Telstra (ASX: TLS) has accused Singtel Optus (ASX: SGT) of failing to make financial disclosures to the ASX regarding its source of funding for the National Broadband Network, just days after its own lack of compliance with the tender process.
“The disclosure rules are clear – if Singtel Optus has made an actual, material commitment of capital to the NBN, then it needs to be disclosed to the ASX,” Telstra said in a statement.
The accusation comes just days after Telstra caused a stir itself by not adhering to the tender rules when it submitted a 12 page bid – compared to Singtel Optus’ 1000 page proposal – that Communications minister Stephen Conroy indicated would be accepted and thrashed out by the expert panel tasked with evaluating all bids.
“Yes it is a bid, albeit very light on detail and non-compliant with the stated goals of the original RFP document,” said Dr Paul Brooks, founder of telecommunications and next-gen network consultancy, Layer 10.
“Normally, a bidder for a tender attempts to put as much information forward up-front, and then the subsequent clarifications are largely incremental information. Telstra have taken the opposite path,” he said.
When lodging its proposal, Telstra said it clearly disclosed its intentions to the ASX, including its desire to commit $5 billion in capital to the project if the “required enablers” are put in place – namely a guarantee of the regulatory framework and protection from structural separation.
“If Telstra gets all the concessions they have asked for, then for other ISPs it would result in a continuation (at best), or a worsening of the stranglehold that Telstra has at the moment,” Brooks said.
Telstra said because Optus has not made any such ASX disclosures it has therefore not made any financial commitment of its own capital to the NBN project.
“With a bid cost of $15 billion and a maximum government contribution of $4.7 billion, this means there is a $10 billion funding hole in the Singtel Optus proposal,” Telstra said.
Telstra added that Singtel Optus is looking like a “sub-prime NBN bidder”.
IBRS analyst Guy Cranswick said he believed when it came to funding Optus would be in a more difficult position than Telstra.
“Their CFO was articulating some concerns about the financial strength of bidding and what the debt versus return equation will mean over the years ahead,” Cranswick said.
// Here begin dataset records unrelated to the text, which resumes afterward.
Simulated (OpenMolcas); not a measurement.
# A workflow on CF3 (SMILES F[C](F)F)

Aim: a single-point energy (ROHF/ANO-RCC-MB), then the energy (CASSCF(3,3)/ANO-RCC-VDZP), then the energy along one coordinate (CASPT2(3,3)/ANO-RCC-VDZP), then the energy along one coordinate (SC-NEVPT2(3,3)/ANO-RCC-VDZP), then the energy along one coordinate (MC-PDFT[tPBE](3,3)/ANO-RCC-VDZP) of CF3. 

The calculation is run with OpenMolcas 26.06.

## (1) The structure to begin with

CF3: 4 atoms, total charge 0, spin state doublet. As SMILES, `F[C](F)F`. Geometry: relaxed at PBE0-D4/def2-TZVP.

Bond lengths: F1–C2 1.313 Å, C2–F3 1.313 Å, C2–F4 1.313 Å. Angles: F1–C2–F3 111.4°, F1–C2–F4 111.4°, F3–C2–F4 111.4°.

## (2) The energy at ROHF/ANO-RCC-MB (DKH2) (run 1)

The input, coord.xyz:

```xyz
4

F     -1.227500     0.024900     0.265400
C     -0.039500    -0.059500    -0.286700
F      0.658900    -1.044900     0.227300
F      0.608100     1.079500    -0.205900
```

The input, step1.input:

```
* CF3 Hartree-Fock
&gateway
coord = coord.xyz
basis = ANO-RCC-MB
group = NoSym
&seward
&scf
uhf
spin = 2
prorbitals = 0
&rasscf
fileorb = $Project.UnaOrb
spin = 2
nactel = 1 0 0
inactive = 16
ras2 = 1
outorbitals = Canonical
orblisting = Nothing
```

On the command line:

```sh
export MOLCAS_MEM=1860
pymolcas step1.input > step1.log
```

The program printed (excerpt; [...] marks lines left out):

“The biggest thing to face at the moment is the deteriorating worldwide economic conditions and the cost of money…The real issue is the money put at risk to invest over a long period of time. The cost of money is still tight and if we can believe what the Prime Minister said in parliament this week Australia will probably take a bit more of a soaking.”
ARN understands that Optus has submitted a fully compliant NBN bid with all required financial information.